The MIT Electric Aircraft Initiative is assessing and developing the potential for sustainable and silent electric aircraft.
The environmental performance of aviation has improved significantly in recent decades, but progress in both noise and emissions is becoming more difficult to achieve. Aviation is a particular challenge because the optimal altitude for flight corresponds to the most sensitive altitude of the atmosphere, especially when it come the creation of artificial line shaped clouds called contrails. These effects serve to magnify the impact of aviation CO2 emissions by around a factor of two.
In many environmental sensing and national security applications the objectives are similar — efficiency and silence are the goal. And if one imagines a future in which drones fill the skies over our cities, the importance of silence and low or no emissions becomes more apparent.
Looking to the longer-term future, we thus seek ways to eliminate or nearly eliminate direct emissions, and to significantly reduce aircraft noise (from drone to commercial aircraft scale).
We aim to find out if electric aircraft are the solution.
The MIT Electric Aircraft Initiative draws together efforts across MIT aimed at long-term research on electric aircraft. Participants come from:
- Department of Aeronautics and Astronautics
- Department of Electrical Engineering and Computer Science
- Lincoln Laboratory
Research spans fundamental propulsion technology development for small drones through to overall aircraft configuration assessment for all-electric commercial aircraft. The focus is on the very long term — technologies that could result in near-silent propulsion and low or no emissions. You can learn more about the overall research areas or read our publications.

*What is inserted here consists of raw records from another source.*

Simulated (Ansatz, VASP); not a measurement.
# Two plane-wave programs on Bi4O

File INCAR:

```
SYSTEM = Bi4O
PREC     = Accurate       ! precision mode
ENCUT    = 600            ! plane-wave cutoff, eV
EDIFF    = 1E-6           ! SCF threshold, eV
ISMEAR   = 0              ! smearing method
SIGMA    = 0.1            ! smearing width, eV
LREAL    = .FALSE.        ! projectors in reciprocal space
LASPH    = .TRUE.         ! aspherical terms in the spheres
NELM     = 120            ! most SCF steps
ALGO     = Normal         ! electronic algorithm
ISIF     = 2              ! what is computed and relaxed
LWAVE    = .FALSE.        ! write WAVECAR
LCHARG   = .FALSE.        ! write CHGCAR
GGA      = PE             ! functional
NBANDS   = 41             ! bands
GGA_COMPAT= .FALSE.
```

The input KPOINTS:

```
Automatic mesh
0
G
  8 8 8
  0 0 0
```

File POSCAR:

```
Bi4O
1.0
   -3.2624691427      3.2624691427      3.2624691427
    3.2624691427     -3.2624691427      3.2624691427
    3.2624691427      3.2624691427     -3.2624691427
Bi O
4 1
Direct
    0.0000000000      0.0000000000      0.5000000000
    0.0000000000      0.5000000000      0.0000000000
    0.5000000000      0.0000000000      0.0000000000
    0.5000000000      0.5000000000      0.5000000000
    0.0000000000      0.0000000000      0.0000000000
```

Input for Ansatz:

The initiative is being led by Prof. Steven Barrett from the MIT Department of Aeronautics and Astronautics, who directs the MIT Laboratory for Aviation and the Environment. The MIT Department of Electrical Engineering and Computer Science effort lead is Prof. David Perreault, who is group leader of the Power Electronics Research Group. The Lincoln Lab effort is led by Dr. Thomas Sebastian. The research team is drawn from groups and labs across these units.